Universal correlation between electronic factors and solute-defect interactions in bcc refractory metals

TL;DR

This study uncovers a universal linear correlation between electronic factors and solute-defect interaction energies in bcc refractory metal alloys, offering a new way to engineer alloy properties.

Contribution

It introduces a universal correlation linking electronic structure features to solute-defect interactions in bcc refractory metals, independent of defect type or site.

Findings

Correlation is linear for specific solute-matrix pairs.

The relation holds across various defect types and sites.

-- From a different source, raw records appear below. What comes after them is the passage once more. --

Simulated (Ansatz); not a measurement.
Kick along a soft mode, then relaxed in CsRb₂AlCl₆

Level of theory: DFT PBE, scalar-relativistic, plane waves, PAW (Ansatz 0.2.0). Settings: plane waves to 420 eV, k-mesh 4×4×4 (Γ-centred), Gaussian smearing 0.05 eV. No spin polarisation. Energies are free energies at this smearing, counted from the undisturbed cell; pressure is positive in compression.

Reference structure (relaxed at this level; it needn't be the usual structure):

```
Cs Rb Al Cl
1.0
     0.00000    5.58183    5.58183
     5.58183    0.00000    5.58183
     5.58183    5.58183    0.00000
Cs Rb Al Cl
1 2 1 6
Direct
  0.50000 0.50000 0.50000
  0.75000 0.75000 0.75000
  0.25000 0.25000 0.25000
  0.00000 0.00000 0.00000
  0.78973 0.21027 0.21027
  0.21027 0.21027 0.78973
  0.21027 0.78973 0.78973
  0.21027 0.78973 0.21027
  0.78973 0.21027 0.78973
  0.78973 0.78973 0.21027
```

Provides a quantitative electronic-structure-based design guideline.

Abstract

The interactions between solute atoms and crystalline defects such as vacancies, dislocations, and grain boundaries play an essential role in determining physical, chemical and mechanical properties of solid-solution alloys. Here we present a universal correlation between two electronic factors and the solute-defect interaction energies in binary alloys of body-centered-cubic (bcc) refractory metals (such as W and Ta) with transition-metal substitutional solutes. One electronic factor is the bimodality of the d-orbital local density of states for a matrix atom at the substitutional site, and the other is related to the hybridization strength between the valance sp- and d-bands for the same matrix atom. Remarkably, the correlation is independent of the types of defects and the locations of substitutional sites, following a linear relation for a particular pair of solute-matrix elements. Our findings provide a novel and quantitative guidance to engineer the solute-defect interactions in alloys based on electronic structures.